By Daniel Wiessner
(Reuters) – A federal jury on Monday ordered Tesla Inc to pay about $3.2 million to a Black former factory worker who won a lawsuit accusing the electric car maker of tolerating severe racial harassment at its flagship Fremont, California assembly plant. The case is one of several involving working conditions at Tesla and other companies owned by billionaire Elon Musk. Here is a look at what is at stake.
WHAT DISCRIMINATION CLAIMS IS TESLA FACING?
The trial involved Owen Diaz, a former elevator operator at the Fremont plant who said he was subjected to harassment including racial slurs and racist caricatures. Diaz won a $137 million verdict at a previous trial in 2021, but a federal judge lowered the jury’s award to $15 million while agreeing that Tesla was liable. Diaz opted for a new trial on damages, where a different jury on Monday awarded him $175,000 for emotional distress and $3 million in punitive damages.
The U.S. Supreme Court has said punitive damages should not be more than 10 times the award for emotional distress and other injuries.
Tesla faces similar but much broader claims of tolerating racist conduct in a proposed class action by Black workers and a separate lawsuit by a California civil rights agency. Individual workers have also hit the company with several race discrimination lawsuits, including one filed last week by the former general manager of a service center in Atlanta. Those cases are in early stages and will not go to trial soon. Tesla has denied wrongdoing and called the agency’s lawsuit politically motivated.
CAN THE PLAINTIFF OR TESLA CHALLENGE THE JURY VERDICT?
Diaz’s lawyers are likely to ask the judge presiding over the case to increase the award at least to the level of the $15 million he awarded last year. Diaz could also ask a San-Francisco-based federal appeals court to order the judge to reconsider, or to order a new trial. His lawyers could argue that the trial judge was wrong to deny their bid last week for a mistrial, in which they claimed Tesla’s lawyers improperly questioned Diaz about alleged racist and sexual comments he made to coworkers. Tesla, meanwhile, could challenge the finding that it was liable to Diaz at all and seek to throw out the entire jury award.
DOES TESLA FACE MORE BIAS CLAIMS THAN OTHER MAJOR AUTO MAKERS?
The handful of pending cases against Tesla is in line with what any large company can expect. What stands out is the consistency of the claims alleging rampant harassment of Black workers at Tesla’s plant in Fremont. Lawsuits against most other companies come from individual plaintiffs making allegations that vary significantly. But all the cases against Tesla claim the company’s small human resources team had inadequate staffing to deal with a stream of complaints from Black employees.
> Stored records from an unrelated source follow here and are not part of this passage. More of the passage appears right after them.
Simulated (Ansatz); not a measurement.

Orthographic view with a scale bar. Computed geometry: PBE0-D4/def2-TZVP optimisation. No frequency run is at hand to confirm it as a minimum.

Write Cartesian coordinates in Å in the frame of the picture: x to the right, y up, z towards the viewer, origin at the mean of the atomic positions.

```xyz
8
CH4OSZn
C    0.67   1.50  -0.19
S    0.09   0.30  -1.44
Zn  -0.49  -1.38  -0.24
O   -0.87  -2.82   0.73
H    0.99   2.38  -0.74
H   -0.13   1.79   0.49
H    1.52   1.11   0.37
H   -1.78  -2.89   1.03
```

WHAT ABOUT OTHER EMPLOYMENT ISSUES?
Tesla is also fighting a spate of sexual harassment lawsuits by female workers at the Fremont plant and another factory near Los Angeles. A pair of other complaints filed with the U.S. Department of Labor last year accuse Tesla of wage theft and worker safety violations at its $1.1 billion truck factory in Austin, Texas. In another pending case, a former production manager claims he was fired for raising concerns about safety issues at the Fremont plant and a factory in Nevada.
Tesla is appealing a U.S. labor board’s decision last August that said the company illegally barred workers at the Fremont plant several years ago from wearing shirts bearing union insignia. Last week, a federal appeals court upheld the board’s separate decision that Musk violated labor law by tweeting that Tesla employees would lose stock options if they joined a union.
In separate cases pending at the labor board, former employees of Tesla and SpaceX, Musk’s rocket company, claim they were fired for criticizing him and the companies’ employment policies.
WHAT HAVE ELON MUSK AND TESLA SAID ABOUT THESE CLAIMS?
In a 2017 email to Tesla staff in response to lawsuits by Diaz and other Black workers, Musk stated that “part of not being a huge jerk is considering how someone might feel who is part of an historically less represented group.” But he went on to say minorities should be “thick-skinned” and accept apologies from coworkers who insult them.
Tesla in court filings has said it does not tolerate discrimination, takes complaints by workers seriously and disciplines employees who violate anti-bias policies. The company also has said it regularly updates management and members of its board on initiatives meant to prevent discriminatory conduct, including in pay and promotions.